I'm having trouble understanding how there can be sufficiently many distinct elements for $\mathbb{R}$ to exist with its properties and yet still be a set.
(The --verbose explanation that follows includes all the bits that friends didn't understand immediately – just skip ahead once you got the idea of each section.)
1. sets are trees
Recall that sets are essentially just (weird) trees, and everything can be encoded as sets: $\newcommand{\set}[1]{\{#1\}}$ $\newcommand{\sO}{\emptyset}$ $\newcommand{\sSO}{\set{\sO}}$ $\newcommand{\sSSO}{\set{\sO,\sSO}}$ $\newcommand{\sSSSO}{\set{\sO,\sSO,\sSSO}}$ $\newcommand{\sSSSSO}{\set{\sO,\sSO,\sSSO,\sSSSO}}$
This tree/set could represent $\set{\sO,\set{\sSSO},\sSSSSO}$ or $\set{\sO,\set{2},\set{0,1,2,3}}$ or $\set{\sO,\set{(0,0)}, 4}$ or … – doesn't really matter. And the one on the left here…

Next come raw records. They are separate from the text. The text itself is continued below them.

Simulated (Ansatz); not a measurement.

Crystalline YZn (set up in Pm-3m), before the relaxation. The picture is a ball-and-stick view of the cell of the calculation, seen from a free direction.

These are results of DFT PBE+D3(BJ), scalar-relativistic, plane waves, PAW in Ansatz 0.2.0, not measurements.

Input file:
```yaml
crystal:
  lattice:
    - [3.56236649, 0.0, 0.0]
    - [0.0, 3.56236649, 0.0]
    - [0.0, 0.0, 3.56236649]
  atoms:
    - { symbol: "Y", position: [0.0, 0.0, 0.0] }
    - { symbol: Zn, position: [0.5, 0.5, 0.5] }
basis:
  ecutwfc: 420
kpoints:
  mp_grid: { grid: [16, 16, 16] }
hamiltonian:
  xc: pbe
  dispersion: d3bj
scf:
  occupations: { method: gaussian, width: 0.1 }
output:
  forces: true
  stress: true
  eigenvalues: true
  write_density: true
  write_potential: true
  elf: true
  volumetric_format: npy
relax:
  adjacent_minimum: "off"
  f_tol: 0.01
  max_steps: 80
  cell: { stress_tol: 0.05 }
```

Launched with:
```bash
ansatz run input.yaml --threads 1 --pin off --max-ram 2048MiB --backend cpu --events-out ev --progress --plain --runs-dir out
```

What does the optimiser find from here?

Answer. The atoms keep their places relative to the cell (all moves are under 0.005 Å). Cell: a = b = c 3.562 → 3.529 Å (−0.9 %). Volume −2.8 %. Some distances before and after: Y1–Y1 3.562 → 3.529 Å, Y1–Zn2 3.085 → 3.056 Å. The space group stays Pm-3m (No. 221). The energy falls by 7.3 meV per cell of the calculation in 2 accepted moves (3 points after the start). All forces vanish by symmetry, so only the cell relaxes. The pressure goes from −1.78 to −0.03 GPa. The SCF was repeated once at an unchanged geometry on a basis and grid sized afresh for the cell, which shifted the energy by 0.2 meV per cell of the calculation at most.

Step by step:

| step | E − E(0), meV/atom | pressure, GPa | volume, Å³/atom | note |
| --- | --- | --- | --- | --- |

…is really the same set as the one on the right, because the branches 2, 4, and 6 from the root are actually the same element. (They just look different because they are shown with "duplicate elements", which don't matter – look at the "triangle" at the end of the left set's rightmost branch: It depicts $\set{\sO,\sO}$, which is actually just $\set{\sO}$. You can keep dissecting stuff manually to identify the actual elements and get rid of the "ghosts"… but you don't need to:)
2. bounded size from bounded depth
There's an easier way to show that the example set above can't be that big: Look at the "depth" / rank of the tree – it limits the number of possible elements, and thereby the possible number of elements. Here's all sets of depth at most $d$:
(…and so on, giving at most 1, 2, 4, 16, 65536, 20[…19725 other digits…]36, … elements.)
The example set in the previous image has depth three, which means that all its elements have depth at most two, so there are at most 4 different elements available for forming the set. This means that the set on the left can't have the "claimed" size of 6, but can really contain at most 4 (distinct) elements. So we don't need to bother looking at the elements in detail to get an upper bound on the size, all we need to know is (a bound on) the depth.
3. the axiom of regularity / no infinite $\in$-chain
The axiom of regularity implies that no set has an infinite descending $\in$-chain (which is why $\in$-induction works). And so bounding the size of the set by the rank / maximum depth should work for all sets, right? That would give an upper bound of $2\uparrow\uparrow d$ elements for any set.
4. the set of real numbers
We also know that the real numbers are uncountable, i. e. the elements of $\mathbb{R}$ cannot be put into 1-to-1 correspondence with the elements of $\mathbb{N}$.
5. the problem
But if there cannot be infinite $\in$-chains, that means the depth is bounded, which bounds the number of possible distinct elements, which… keeps things countable? But then where are all those elements of $\mathbb{R}$ coming from?
What's the trick that makes this work without blowing up (i. e. no infinite $\in$-chain from which you could derive nonsense) while still preventing the collapse to countability?
A set does not have to have bounded depth! Consider the set $S=\{\emptyset,\{\emptyset\},\{\{\emptyset\}\},\{\{\{\emptyset\}\}\},\dots\}$. Each individual path down the tree of this set is finite, but there are infinitely many branches that split up at the first level and each has a different length, so there can still be infinitely many elements and unbounded depth.
Now note that we can take not just this set $S$ but any subset of it. Since $S$ is infinite, there are uncountably many different subsets of $S$. If we take the set $\mathcal{P}(S)$ of all subsets of $S$, we get an uncountable set. This set still can be represented by a tree with no infinite branches, it just branches a lot in the first two levels!